Trishula Symbol

Trishula Symbol – History and Meaning

Trishula is a spear or trident, a divine symbol used as one of the primary symbols in Hinduism. 

This symbol is associated with Shiva, the Hindu god of destruction. Shiva’s trishula is the three-pointed spear or trident that he carries.

In India and Thailand, the term “trishula” is also used to refer to a short-handled weapon mounted on a staff or danda. The trishula often comes bladed.

Trishula Symbol – History and Meaning

If you want to learn more about the Trishula symbol, read on to find out the meaning, history, and significance of this Hindu and Buddhist symbol.

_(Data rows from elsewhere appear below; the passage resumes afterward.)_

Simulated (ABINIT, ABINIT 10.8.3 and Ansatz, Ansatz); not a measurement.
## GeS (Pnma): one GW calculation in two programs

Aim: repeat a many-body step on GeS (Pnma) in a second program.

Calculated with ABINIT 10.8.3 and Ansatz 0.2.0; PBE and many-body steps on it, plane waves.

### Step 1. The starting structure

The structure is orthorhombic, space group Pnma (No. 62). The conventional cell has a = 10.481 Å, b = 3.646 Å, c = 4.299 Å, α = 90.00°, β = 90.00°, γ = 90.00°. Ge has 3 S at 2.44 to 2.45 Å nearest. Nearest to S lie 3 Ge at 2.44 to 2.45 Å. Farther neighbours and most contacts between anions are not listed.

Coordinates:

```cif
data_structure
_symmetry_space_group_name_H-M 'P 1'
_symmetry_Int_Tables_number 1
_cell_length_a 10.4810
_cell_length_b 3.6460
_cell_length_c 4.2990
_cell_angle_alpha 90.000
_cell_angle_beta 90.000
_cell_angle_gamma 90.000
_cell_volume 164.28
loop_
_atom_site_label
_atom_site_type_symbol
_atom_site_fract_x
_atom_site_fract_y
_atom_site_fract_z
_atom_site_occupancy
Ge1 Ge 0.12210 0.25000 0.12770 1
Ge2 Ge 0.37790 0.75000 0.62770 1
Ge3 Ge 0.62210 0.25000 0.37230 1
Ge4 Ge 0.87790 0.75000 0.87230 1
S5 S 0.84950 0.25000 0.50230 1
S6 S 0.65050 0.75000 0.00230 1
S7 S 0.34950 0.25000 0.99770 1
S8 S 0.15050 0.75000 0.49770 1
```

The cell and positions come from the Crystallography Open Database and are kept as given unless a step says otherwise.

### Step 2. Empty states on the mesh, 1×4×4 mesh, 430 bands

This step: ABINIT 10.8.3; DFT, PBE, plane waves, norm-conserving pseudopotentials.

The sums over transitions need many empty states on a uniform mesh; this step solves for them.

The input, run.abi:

History of Trishula Symbol

Trishula Symbol

The story goes that the sun god Surya married Samjna, daughter of the divine architect Vishwakarma. Samjna soon became unhappy with married life because of Surya’s unbearable heat.

When she complained to her father, Vishwakarma mediated between the couple and Surya agreed to reduce his heat to accommodate his wife.

The said discarded solar matter fell to the earth, lessening his heat by ​1⁄8. That matter from the sun was then used to create the trishula.

In the Shiva Puran, the god Shiva has had trishula from the very beginning. He used it to cut off the original head of Ganesha. Shiva is Shambu or Swayambhu, the eternal soul created by no one.

He was born of his own volitions, coming out as a direct incarnation of Sadashiva, who is considered by some as Shiva’s highest form.

The goddess Durga also bears a trishula among other weapons, having received celestial weaponry from both Vishnu and Shiva.

The Trishula Symbol

Trishula Symbol
Trishula Symbol

In Hinduism, the trishula symbol represents the destruction of old ways in order to create new ones. It is also a symbol of the nadis or energy currents within the subtle body.

The three prongs or points of the trishula are representative of the acts of creation, preservation, and destruction. These are all attributed to the god Shiva. In weaponry, the trishula is symbolic of Shiva’s ability to destroy evil.

The three prongs have more various symbolic meanings and significance in Hinduism. They symbolize will, action, and wisdom; past, present, and future; body, mind, and inner self; as well as soul, fire, and earth; and soul, passion, and embodied soul.

They are also representative of law and order, bliss/mutual enjoyment, and emanation/created bodies; compassion, joy, and love; prayer, manifestation, and sublime.

Practice, understanding, and wisdom are also said to be represented by these prongs; as well as death, ascension, and resurrection.

The three prongs of a trishula also symbolically means happiness, comfort, and boredom; pride, repute, and egotism; clarity, knowledge, and wisdom. They are as well representative of heaven, mind, and earth; insight, serenity, and anti-conceit; and logic, passion, and faith.

The two side prongs of a trishula go up to a person’s brow, while the prong in the middle rises higher. This middle prong symbolizes the “all-seeing eye,” the eye of knowledge and spiritual wisdom.

In Buddhism, a trishula symbol is usually found on top of the dharmachakra or the wheel of the law. This particular trishula is symbolic of wisdom, purity, and compassion.

Trishula Symbol Meaning

The name “trishula” is derived from the Sanskrit words tri, meaning “three,” and sula, meaning “a sharp stake” or “iron pin.” This refers to the trishula’s three prongs.

A similar word, “trishel,” means “cross” in Romani.

Trishula may sometimes also denote the Buddhist symbol of the triratna.